The 2010 elections marked an historic transfer of power in North Carolina’s General Assembly. The new Republican majority was swept in largely based on their promises of fiscal responsibility.
But if North Carolinians are to take the promises of fiscal restraint seriously, the new leadership in Raleigh should pass two pieces of legislation that are long overdue. Doing so would mark the first meaningful spending reform in generations.
If the new majority is serious about controlling spending they will first adopt what is commonly known as a Taxpayer Bill of Rights, or TABOR. The basic premise of a TABOR is to tie the annual growth of state spending to equal the rate of inflation plus population growth. Each year, the spending cap would be calculated and any excess revenue collected would be directed to a “rainy day fund” to serve as a backstop for future budget deficits. Once the rainy day fund at sufficient levels, any further extra revenue can be returned to taxpayers.

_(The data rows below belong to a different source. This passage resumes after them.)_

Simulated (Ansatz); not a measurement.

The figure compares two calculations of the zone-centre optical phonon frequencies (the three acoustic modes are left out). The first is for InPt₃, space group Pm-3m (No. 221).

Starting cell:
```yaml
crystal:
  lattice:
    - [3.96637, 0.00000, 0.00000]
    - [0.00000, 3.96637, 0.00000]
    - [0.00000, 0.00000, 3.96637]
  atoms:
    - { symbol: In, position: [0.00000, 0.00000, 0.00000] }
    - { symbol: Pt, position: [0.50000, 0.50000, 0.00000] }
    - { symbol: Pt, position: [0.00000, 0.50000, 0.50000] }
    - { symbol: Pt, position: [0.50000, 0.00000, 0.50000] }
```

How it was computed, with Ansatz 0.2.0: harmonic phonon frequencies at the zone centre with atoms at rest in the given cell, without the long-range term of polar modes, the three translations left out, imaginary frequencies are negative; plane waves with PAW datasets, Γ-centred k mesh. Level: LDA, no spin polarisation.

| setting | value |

The benefits of a TABOR would be many. By restraining the annual growth rate of state spending, the state’s year-to-year budgetary fluctuations would be smoothed out and more predictable. A review of North Carolina’s state budget history makes a compelling argument for TABOR.
Over the past several decades, a discernable budget pattern emerges: During times of healthy economic growth, state spending is dramatically ratcheted up, and when recession hits the spending dips sharply. This decades-long roller coaster ride has resulted in countless “budget crises” and sends budget writers in Raleigh into a panic. Times of panic rarely produce sound public policy.
A TABOR would help avoid the severe ups and downs. During flush economic times, the spending restraint will temper the rate of spending growth and see to it that excess revenues are aggressively set aside in a rainy day fund. When the economic cycle inevitably turns down, TABOR’s restraints will make the state’s spending commitments much more manageable than otherwise. Moreover, lawmakers will be sitting on sufficient reserves to avoid sudden cuts to spending that so many are howling about today.
Where would North Carolina be now if it had implemented a TABOR prior to the current recession? Had North Carolina implemented a spending restraint beginning with the 2004-05 budget (using fiscal year 2003-04 as the baseline), the 2008-09 budget would have been limited to $18.7 billion, compared to the $21.35 billion lawmakers actually approved for that year. Recall that, due to the onset of the recession, actual available revenue was limited to $19.65 billion for the year. In other words, with a TABOR in place for just the previous five years, rather than a budget “shortfall” of nearly $2 billion in fiscal year 2008-09, the state would have had nearly a billion in revenue to spare.
Furthermore, during each of those five years under TABOR the excess revenue collected would have been set aside. In this example, that means North Carolina would have been sitting on a rainy day fund of just under $9 billion.
If such a built-in spending restraint had been in place during the past few years — instead of desperately grasping at billion-dollar tax hikes and billions more in federal stimulus funds — North Carolina budget writers would have been asking “what budget gap?”
The second piece of legislation desperately needed to get North Carolina’s fiscal house in order is a legal requirement to ensure that all new state debt receives voter approval. Thanks to a funding mechanism known as Certificates of Participation (COPs), the state has been able to circumvent voter approval for new state debt since 2000.
Unsurprisingly, without this accountability measure North Carolina’s state debt has exploded. Per-capita state debt has more than doubled in less than a decade, annual payments to pay down the debt have more than tripled, and the State Treasurer’s Office has warned that the state’s bond rating is in jeopardy if it continues to skirt voter approval for new debt.
Since 2000, annual payments on the state debt have swelled by more than $450 million. In light of the current budget crunch, that $450 million could finance more than 8,000 public school teachers.
And what makes more sense than first getting permission from citizens before running up more debt that the citizens will be forced to pay back? Anything less is tantamount to a thief stealing your credit card and maxing it out.
The new majority in North Carolina’s General Assembly rode a wave of public sentiment demanding fiscal restraint and accountability into office. Nothing would live up to the citizens demands better than a Taxpayer Bill of Rights and requirement of voter approval for all new state debt.